The book comprises three parts: part I focuses on the paradigmatic (security based "armed conflict" vs. human rights centered "law enforcement" paradigms) and the normative complexities of the interaction between both regimes in the "fight against terror" and in other, allegedly new, types of wars. Part II discusses the interplay between IHRL and IHL in the context of three specific regimes: belligerent occupation; the European Court of Human Rights and the protection of cultural heritage. Part
III explores the potential fusion of IHL and IHRL into a new paradigm in two areas: post-bellum accountability and compensation to victims of war crimes.

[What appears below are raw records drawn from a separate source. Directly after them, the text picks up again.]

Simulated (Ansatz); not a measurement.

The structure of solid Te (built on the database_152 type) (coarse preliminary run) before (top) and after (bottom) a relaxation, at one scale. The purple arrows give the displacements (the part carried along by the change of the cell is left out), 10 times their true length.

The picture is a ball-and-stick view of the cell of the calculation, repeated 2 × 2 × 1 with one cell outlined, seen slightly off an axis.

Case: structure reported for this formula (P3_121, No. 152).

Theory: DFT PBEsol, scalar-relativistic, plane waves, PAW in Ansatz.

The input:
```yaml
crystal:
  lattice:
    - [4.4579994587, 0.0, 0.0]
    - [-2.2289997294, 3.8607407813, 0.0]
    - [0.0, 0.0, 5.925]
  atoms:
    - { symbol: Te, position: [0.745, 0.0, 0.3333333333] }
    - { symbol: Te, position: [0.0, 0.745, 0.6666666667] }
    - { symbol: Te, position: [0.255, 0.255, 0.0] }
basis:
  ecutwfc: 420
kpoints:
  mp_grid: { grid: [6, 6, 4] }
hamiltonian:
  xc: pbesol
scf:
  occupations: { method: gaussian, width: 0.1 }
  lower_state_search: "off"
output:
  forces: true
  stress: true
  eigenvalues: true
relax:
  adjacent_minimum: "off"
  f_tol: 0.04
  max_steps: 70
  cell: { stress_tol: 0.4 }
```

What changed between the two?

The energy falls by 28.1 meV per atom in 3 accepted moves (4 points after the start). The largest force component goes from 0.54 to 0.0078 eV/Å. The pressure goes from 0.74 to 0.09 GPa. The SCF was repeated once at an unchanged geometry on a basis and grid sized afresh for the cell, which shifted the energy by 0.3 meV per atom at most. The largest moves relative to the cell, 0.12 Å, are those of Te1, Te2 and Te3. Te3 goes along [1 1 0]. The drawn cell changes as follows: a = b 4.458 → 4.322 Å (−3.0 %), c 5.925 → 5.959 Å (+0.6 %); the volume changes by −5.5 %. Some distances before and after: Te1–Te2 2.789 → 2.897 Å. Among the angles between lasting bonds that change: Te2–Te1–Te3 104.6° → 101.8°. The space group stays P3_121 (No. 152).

The range of issues, multitude of competing norms and narratives, and shifting paradigms explored in this collection, converse with each other. This conversation mirrors the process through which international law - paying deference to political realities while simultaneously seeking to transcend them - charts new pathways to advance its humanizing project.
Table of Contents
- I. ENTREE
- 1. Introduction: Pas de Deux
- II. ADAGIO
- 2. Human Rights and Humanitarian Law as Competing Legal Paradigm for Fighting Terror
- 3. The Role of Human Rights and International Humanitarian Law in New Types of Armed Conflicts
- 4. Norm Conflicts, International Humanitarian Law and Human Rights Law
- III. VARIATIONS
- 5. PathoLAWgical Occupation: Normalizing the Exceptional Case of the Occupied Palestinian Territory (OPT) and Other Legal Pathologies
- 6. The Role of the European Court of Human Rights in Monitoring Compliance with Humanitarian Law in Armed Conflict
- 7. Cultural Heritage in Human Rights and Humanitarian Law
- IV. CODA
- 8. Are Victims of War Crimes Entitled to Compensation?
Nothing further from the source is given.